I am working on a very technical feature, which is very relevant for integrations and legacy systems and I want to share my thoughts with you.
At the moment, all Ids are generated using a GUID (Global unique identifier). This is 16 byte long globally unique identifier that is generated for each new content id, app, schema, rule and so on.
A GUID looks like this:
I find this article very useful: https://devblogs.microsoft.com/oldnewthing/20080627-00/?p=21823
Because it is globally unique you only need the identifier to identify a content item, you do not need the name or id of the app for example. When you use the API, the app name and schema name are first converted to their internal identifier and then we use this id for all further operations. It is very easy to deal with them because of the uniqueness; you cannot by accident address the content item from another app, because you have forgotten to include the app id or name in your database query.
But there are a few problems:
When we restore a backup we cannot use the previous ids anymore, because there are already in use. Because the previous app has not been deleted and the app is a clone and furthermore because Squidex does not delete things and the previous app is still somewhere in the system. Therefore we have to generate a new ID for each entity in the backup (rules, schemas, content items, assets, asset folders…). The code to do it is very ugly and uses the JSON serializer for that, which is like a working hack.
But another problem is that you cannot store or hard code ids. Lets imagine that a particular content item should always been shown on the start page of an website. Then you cannot just hard code the ID to fetch this content item, you have to to use another field, because when you restore a backup, the ids has changed. You can also not cache or store the content ID in a database, because again: It might change.
2. Legacy systems and migration
When people start to work with Squidex they have usually existing data, they need to migrate and these data records typically come from a database. So they already have an ID, for example an auto incremented integer, a string, URI or just GUID as well. And because the ID is auto generated by Squidex, it cannot be your existing ID. Therefore you have to introduce an field with just the old ID and sometimes you have to resolve references just because you need to access the previous ID, but you are not interested in other fields. This makes the data modelling more complicated than necessary.

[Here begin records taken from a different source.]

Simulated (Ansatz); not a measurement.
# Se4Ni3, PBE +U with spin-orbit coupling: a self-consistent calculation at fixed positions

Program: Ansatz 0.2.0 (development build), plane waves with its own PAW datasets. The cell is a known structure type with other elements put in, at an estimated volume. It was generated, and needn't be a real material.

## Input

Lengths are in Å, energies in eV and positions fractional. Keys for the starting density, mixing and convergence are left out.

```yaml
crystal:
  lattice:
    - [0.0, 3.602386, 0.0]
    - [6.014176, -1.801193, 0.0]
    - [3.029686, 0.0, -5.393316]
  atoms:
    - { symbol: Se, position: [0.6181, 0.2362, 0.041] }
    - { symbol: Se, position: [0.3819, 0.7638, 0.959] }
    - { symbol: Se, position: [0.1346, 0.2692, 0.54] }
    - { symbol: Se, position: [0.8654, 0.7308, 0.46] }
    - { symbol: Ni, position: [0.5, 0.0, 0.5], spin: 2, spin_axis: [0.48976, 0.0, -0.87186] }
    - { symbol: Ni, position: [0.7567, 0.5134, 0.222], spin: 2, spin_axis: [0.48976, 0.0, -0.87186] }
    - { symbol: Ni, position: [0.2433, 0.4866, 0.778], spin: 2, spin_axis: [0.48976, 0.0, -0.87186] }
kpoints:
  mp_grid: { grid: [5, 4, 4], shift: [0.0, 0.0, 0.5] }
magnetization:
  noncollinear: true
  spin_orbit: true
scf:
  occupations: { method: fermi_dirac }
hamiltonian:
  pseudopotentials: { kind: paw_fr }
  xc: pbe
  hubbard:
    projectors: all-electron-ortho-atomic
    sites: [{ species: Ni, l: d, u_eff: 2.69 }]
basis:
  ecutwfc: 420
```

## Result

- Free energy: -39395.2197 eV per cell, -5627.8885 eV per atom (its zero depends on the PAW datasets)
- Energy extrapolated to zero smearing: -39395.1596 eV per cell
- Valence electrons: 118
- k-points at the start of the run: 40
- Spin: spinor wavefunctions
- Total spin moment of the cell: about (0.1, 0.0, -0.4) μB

Because you cannot define the ID yourself, synchronization processes are harder than they need to be. When you want to make an upsert (either insert or update) you always need an extra query per content item for the synchronization which really slows everything down. And because of the weak consistency of unique validation in Squidex you have no guarantee that your content item is not generated twice.
Solution: Define your own ID
To solve all three problems I am working on a big improvement, so that you can define the content ids your self.
This consists of the following tasks:
- Convert all code that uses GUIDs to use strings.
- Ensure that the app id is always used when referencing other content items.
- Getting rid of the hack for backups.
It only sounds like a small feature, but you can have a look to the PR: https://github.com/Squidex/squidex/pull/524/files
But this provides the following advantages:
- New upsert endpoint is possible
- Define your own content ids.
- IDs do not change when restoring an backup.
- Better performance for upsert and synchronization scenarios.
There will be two restrictions:
- Content ids must be unique within an app (e.g. you cannot have two same ids in two schemas). I am not 100% sure about this yet.
- Content ids cannot be reused. Once a content item has been deleted, the ID is “lost” for this app.
Feedback is very welcome.